Motor snippets from around the world
E-Toll battle gets real, Elon Musk’s plan for subterranean cars, and you don’t need petrol to set a Ring record
GLOVES ARE OFF AS E-TOLL COURT PAPERS
Johannesburg:
The Organisation Undoing Tax Abuse (OUTA) has moved to the next round of the civil challenge against the e-toll system implemented in Gauteng by the South African National Roads Agency Ltd (SANRAL).
OUTA has served SANRAL with its responding pleas to the summonses issued for outstanding e-toll payments against OUTA’s contributing supporters.
Effectively, this becomes the “test case” which will highlight why OUTA believes the Gauteng e-toll scheme was introduced unlawfully. The matter is being heard in the Pretoria High Court.
“We regard the e-toll system as unjust and illegal for a number of reasons,” says Ben Theron, OUTA’s Chief Operating Officer. “We have gathered our facts and prepared our case over the past few years, so as to present compelling arguments and merits which will speak for themselves.”
“The real fight is now only beginning,” says Wayne Duvenage, Chairman of OUTA.
BUILDING TUNNELS UNDERGROUND TO BEAT THE TRAFFIC California:
Elon Musk has announced a futuristic vision of transportation involving underground roadway systems beneath bustling cities such as Los Angeles. The South African-born innovator and founder of Tesla and SpaceX, has established The Boring Company to dig a network of tunnels (hence ‘boring’) to relieve traffic congestion in cities.
A video released by The Boring Company (see it at https://goo.gl/gvwxgV) explains how the concept would work. It shows a Tesla car amidst gridlocked traffic driving onto a metal lift in the road that lowers the Tesla underground to a road network in which individual cars are transported at high speeds (up to 200km/h) on sled-like platforms between destinations – doing away with traffic and associated collisions.

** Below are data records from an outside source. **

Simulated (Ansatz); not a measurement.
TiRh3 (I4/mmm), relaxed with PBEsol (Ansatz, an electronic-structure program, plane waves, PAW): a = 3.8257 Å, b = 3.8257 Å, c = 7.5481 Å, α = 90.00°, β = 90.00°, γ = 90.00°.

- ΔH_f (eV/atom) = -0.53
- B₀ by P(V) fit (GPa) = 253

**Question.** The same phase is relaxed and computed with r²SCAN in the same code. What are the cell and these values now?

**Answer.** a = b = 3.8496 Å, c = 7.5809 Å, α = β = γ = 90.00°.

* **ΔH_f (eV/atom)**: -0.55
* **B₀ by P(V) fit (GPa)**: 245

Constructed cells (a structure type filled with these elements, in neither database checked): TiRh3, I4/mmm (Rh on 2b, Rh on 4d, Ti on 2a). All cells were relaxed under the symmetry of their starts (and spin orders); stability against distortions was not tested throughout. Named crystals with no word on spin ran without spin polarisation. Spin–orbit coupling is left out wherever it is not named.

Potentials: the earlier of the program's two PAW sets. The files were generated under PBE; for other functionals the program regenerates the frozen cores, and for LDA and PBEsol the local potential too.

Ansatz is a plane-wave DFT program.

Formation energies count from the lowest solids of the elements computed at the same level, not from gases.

Musk says a trip from the Los Angeles suburb of Westwood to LA Airport would take five minutes, as opposed to around an hour during rush hour.
The Boring Company has a lengthy tunnel and a prototype for the high-speed sled, located underneath the SpaceX headquarters in Hawthorne, California. Musk has stated that his boring machine, nicknamed Godot, can dig approximately 1.6km per week.
If we see significant enough advances in tunnel boring and new materials (perhaps at the heart of Musk’s invention), the cost will likely decrease sharply and make Musk’s futuristic tunnel system more achievable. No doubt it will cost users of the system a pretty penny to beat the traffic, however.
ELECTRIC SUPERCAR TAMES THE RING Nurburg, Germany:
The ring has a new king. In October 2016, the prototype Nio EP9 electric supercar lapped the Nordschleife of the Nurburgring, in damp and slippery condi- tions, in 7min05.12s, to become the world’s fastest street-legal electric car.
But the Chinese-based company said at the time the car could go a lot faster given more favourable conditions, and last Friday the EP9 knocked nearly 20 seconds off its own Nurburgring record, with a lap of 6.45.9.
That makes it the outright quickest streetlegal car ever to lap the famed circuit, ahead of supercars like the petrol-powered Lamborghini Huracan Performante (6.52.01) and petrol-electric Porsche 918 Spyder (6.57.0).
With four electric motors, each with its own gearbox, the EP9 pushes out an incredible 1000kW of power and claims performance figures of 0-200km/h in 7.1 seconds and a top speed of 313km/h. It is not stated how often the battery needs a recharge however.
Only ten units of the EP9 electric supercar willl be built to order at $1.48 million (R19.5-million) each.